Senate debates

Monday, 31 October 2011

Adjournment

Regional Development Australia Fund

10:19 pm

Photo of Barnaby JoyceBarnaby Joyce (Queensland, National Party, Leader of The Nationals in the Senate) Share this | | Hansard source

It is a long way from Queensland to Geelong and Geelong is where I was on the weekend. Whilst I was travelling down from St George, I went past Thallon, which is a town that at times has up to 300,000 tonnes of grain stacked beside it. Unfortunately, the railway lines at Thallon only have the capacity to move rolling stock at 40 kilometres an hour. It is a town which really should have a flour mill—and which, in any other nation, would have flour mill—but does not have a flour mill. What it does have is a whole heap of trucks which cart grain into the Thallon silo. Then, when they need to move it, they cart it out of the Thallon silo—the legacy of that being potholes in the road.

As I travelled down, I also passed Moree, one of the richest agricultural shires not only in Australia but, at its peak, in the world. We went past Coonamble, one of the big prime wheat-growing areas; Dubbo, a massive stock-selling area; and Deniliquin, a town which has the capacity to feed up to 20 million people. When you think about it, that is quite an honourable thing for our nation to do, especially when you consider how this is a time of privation in the world and how people are going without. They produce rice at Deniliquin and rice is a staple. As a staple, it flows from the very top to the very bottom. If we did not produce that rice, someone, whether in the Southern Sudan or on the Thai-Burma border, would starve to death. I think that is one of the greatest things our nation can do—to produce food that feeds people.

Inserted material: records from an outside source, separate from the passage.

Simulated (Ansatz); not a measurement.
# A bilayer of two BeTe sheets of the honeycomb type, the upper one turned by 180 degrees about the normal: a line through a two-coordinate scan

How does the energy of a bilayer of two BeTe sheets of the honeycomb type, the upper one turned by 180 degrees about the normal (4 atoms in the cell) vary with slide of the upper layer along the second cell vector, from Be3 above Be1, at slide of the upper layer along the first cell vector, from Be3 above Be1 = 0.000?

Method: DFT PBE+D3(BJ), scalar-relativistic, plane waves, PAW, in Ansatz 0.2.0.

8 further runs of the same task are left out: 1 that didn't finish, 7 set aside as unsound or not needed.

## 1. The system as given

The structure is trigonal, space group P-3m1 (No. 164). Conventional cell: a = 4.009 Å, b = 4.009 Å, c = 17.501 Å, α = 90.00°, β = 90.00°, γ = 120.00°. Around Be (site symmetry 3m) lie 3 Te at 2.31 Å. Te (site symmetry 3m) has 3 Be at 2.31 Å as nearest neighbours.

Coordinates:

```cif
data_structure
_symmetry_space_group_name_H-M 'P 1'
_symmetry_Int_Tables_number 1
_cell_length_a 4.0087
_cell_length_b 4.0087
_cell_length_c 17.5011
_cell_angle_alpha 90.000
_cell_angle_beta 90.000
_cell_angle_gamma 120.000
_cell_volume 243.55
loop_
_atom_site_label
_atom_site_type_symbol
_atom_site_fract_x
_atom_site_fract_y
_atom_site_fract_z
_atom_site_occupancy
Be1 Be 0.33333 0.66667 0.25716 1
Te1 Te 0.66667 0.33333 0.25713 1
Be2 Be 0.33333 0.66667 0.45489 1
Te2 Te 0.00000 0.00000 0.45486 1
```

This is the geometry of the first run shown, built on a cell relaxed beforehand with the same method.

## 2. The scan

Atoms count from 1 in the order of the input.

You continue on and you go past Shepparton and Mildura, towns with a great horticultural capacity, and you finally end up at Geelong. Geelong is a very admirable town with a great manufacturing base—the pride of our nation and an essential element of our nation if we ever end up under attack and have to have a quantitative expansion of our metal-producing and fabrication industries to support our armed forces. It would be places such as Geelong which would do that. But what is sad is that, of all those towns I mentioned, only one got anything from the $150 million first round of the Regional Development Australia Fund, or RDAF, grants—and that was Geelong. Geelong got $10 million in one grant for their football stadium. The Cats are a great football team, but they got $10 million. All the other towns got nothing. I think they also got $10 million for the library and heritage centre—so $20 million in all, while nobody else got anything.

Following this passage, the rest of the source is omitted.